National Park Minister says thank you to South Downs volunteers

December 5, 2017

Lord Gardiner, Minister for National Parks, visited the South Downs National Park ahead of International Volunteer Day, marked on 5 December each year, to celebrate the power and potential of volunteering.

South Downs Volunteer Rangers with Lord Gardiner (second from right) and Assistant Ranger Kate (centre in red headband).

On 1 December Lord Gardiner met some of the South Downs Volunteer Rangers who give up their time in the West Sussex part of the South Downs at Stedham Camp Site, run by Midhurst Youth Trust. During the summer the campsite is full of youth groups and South Downs National Park assistant ranger Kate showed Lord Gardiner how the volunteers are laying a hedge on the site, using traditional skills. The minister also had the chance to get involved in the task.

National Parks Minister Lord Gardiner said:
“England’s National Parks are some of our most cherished and breath-taking landscapes, and the hard work and dedication of volunteers around the country is a vital part of safeguarding them for future generations.

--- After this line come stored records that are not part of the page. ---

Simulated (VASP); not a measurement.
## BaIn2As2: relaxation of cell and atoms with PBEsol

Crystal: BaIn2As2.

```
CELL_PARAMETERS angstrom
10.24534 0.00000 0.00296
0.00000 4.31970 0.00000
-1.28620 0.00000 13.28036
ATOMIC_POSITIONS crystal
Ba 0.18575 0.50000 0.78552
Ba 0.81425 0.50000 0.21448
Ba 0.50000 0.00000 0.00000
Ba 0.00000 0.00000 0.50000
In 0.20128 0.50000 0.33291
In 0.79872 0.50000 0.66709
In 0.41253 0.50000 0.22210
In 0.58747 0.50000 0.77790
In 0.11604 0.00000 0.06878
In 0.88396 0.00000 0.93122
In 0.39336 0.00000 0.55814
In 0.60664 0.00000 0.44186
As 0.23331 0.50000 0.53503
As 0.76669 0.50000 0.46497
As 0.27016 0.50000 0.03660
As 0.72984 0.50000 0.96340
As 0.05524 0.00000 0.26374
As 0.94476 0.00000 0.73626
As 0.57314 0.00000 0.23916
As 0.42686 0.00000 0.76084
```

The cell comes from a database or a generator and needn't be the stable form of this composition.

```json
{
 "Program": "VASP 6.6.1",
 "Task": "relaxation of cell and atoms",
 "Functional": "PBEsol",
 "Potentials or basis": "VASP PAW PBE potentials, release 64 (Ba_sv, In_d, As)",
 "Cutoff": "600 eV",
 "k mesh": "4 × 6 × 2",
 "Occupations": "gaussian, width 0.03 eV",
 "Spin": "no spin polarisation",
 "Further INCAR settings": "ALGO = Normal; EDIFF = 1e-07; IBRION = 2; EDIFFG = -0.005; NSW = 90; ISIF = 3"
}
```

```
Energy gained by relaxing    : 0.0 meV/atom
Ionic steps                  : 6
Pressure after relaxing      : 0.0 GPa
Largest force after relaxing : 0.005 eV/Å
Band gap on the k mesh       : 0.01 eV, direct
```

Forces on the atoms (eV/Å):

Assistant Ranger Kate helps Lord Gardiner to lay a hedge using traditional skills

“I had the great pleasure of spending some time with volunteers recently from the South Downs National Park Volunteer Ranger Service, and their enthusiasm for the work they do was inspiring. I would encourage anyone living near a National Park to get involved with volunteering work.”

 

Margaret Paren, Chair of the South Downs National Park Authority, said:
“With Christmas just around the corner, International Volunteer Day is the perfect opportunity to say thank you to all the people who give up their time, year-round, to volunteer in the National Park.

“Last year the South Downs Volunteer Ranger Service gave up 6,372 days of their time to enhance and care for the South Downs National Park. That’s an astonishing seventeen-and-a-half years of volunteer time given, in the space of just one year, by around 450 people!”

The South Downs Volunteer Rangers vary in age from 17 to 86 with the longest serving member having spent 34 years volunteering – decades before the South Downs was officially designated as a National Park.

Hedge laying is only one example of the work that South Downs Volunteer Rangers take on. Depending on the season they might be:

  • managing habitats – for example, clearing scrub for restoration of grassland and heath or coppicing woodland;
  • working to improve access – installing gates and stiles; clearing footpaths and bridleways; or monitoring and maintaining the South Downs Way;
  • involved in construction tasks – building barn owl and other bird boxes, bug hotels, artificial otter holts, or benches;
  • monitoring wildlife, this might include butterflies, mink, water voles, wild flowers, dormice and farmland birds;
  • collecting oral histories and undertaking archival research;
  • raising awareness of the National Park; and
  • helping with desk-based work.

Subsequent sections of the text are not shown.